I think the answer that has the most votes, while good in and of itself, does not do justice to your question.
In some ways, the cleavage between "mathematical" statements as you call them, and empirical relates to, as another poster noted, the distinction between analytic (truth-functionally true) and contingent (not truth-functionally true). I'm using these roughly as the logical positivists did, and as they are defined in first-order logic.
A logical theorem, e.g. modus ponens, is analytic/truth-functionally true. As is a proof of Fermat's Theorem, and mathematical proof generally. Your characterization of "mathematical" based on the example you gave, corresponds to what in various ways has been called analytic or necessary propositions. These can uncouple depending on further assumptions. (Kant's definition of analytic would not apply here as it's limited to definitions only).
So to answer your question more robustly: the distinguishing criterion is a theory of deductive proof. Axiomatic systems are systems where given a few primitive assumptions (which themselves require no proof), all further statements, are formally deducible from them. Most accounts of proof, at least orthodox ones, are deductive in this way. This includes mathematical proof.
So this brings us to your last point:
Consider also the statement “Algorithm A will do task X faster than
Algorithm Y”. It is not immediately clear whether this statement is
empirical or mathematical.
There's a proof that a set of statements are Turing computable called the Church-Turing Thesis. This is a formal proof that has the following empirical implications: if a physical computer meets the minimal threshold of a general computer (Turing completeness), then it will compute at least a subset of Turing computable algorithms.
In other words, Turing computability refers to all the logically possible algorithms. But all the logically possible algorithms cannot be realized empirically. Why? Some empirical laws like entropy limit how much energy can be converted to work, and the availability of energy for conversion to work more generally.

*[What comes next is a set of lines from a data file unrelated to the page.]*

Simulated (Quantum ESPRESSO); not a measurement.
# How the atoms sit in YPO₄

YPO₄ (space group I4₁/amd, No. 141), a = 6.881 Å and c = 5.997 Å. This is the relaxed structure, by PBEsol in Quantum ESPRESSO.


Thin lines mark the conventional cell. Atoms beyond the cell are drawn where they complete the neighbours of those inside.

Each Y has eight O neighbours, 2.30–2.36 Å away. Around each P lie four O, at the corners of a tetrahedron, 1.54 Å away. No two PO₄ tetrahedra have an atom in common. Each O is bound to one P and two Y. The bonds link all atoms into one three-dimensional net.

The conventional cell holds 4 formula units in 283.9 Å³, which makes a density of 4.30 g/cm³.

As regards the efficiency of algorithms, my understanding is that you can give formal proofs for the limiting behaviour of a function as it approaches infinity for example. These are purely mathematical/deductive ways that have implications for all empirically possible/instantiated algorithms. However, once you built-in any empirical assumptions into your algorithm, namely about the way the world is, that is no longer a proposition justified by definitions, axioms, and proof alone. Every instantiation of an algorithm is empirical by nature and subject to empirical limits. However, algorithms in the abstract can be stated as proofs.
Note on Quine: I think it's well noted that this distinction as I have characterized it can be attacked, but it's important to begin with it first and expound justifications for it since so much of logic, set theory, mathematics rest on formal deduction. Anything not arrived at through deduction alone, can be said to be empirical.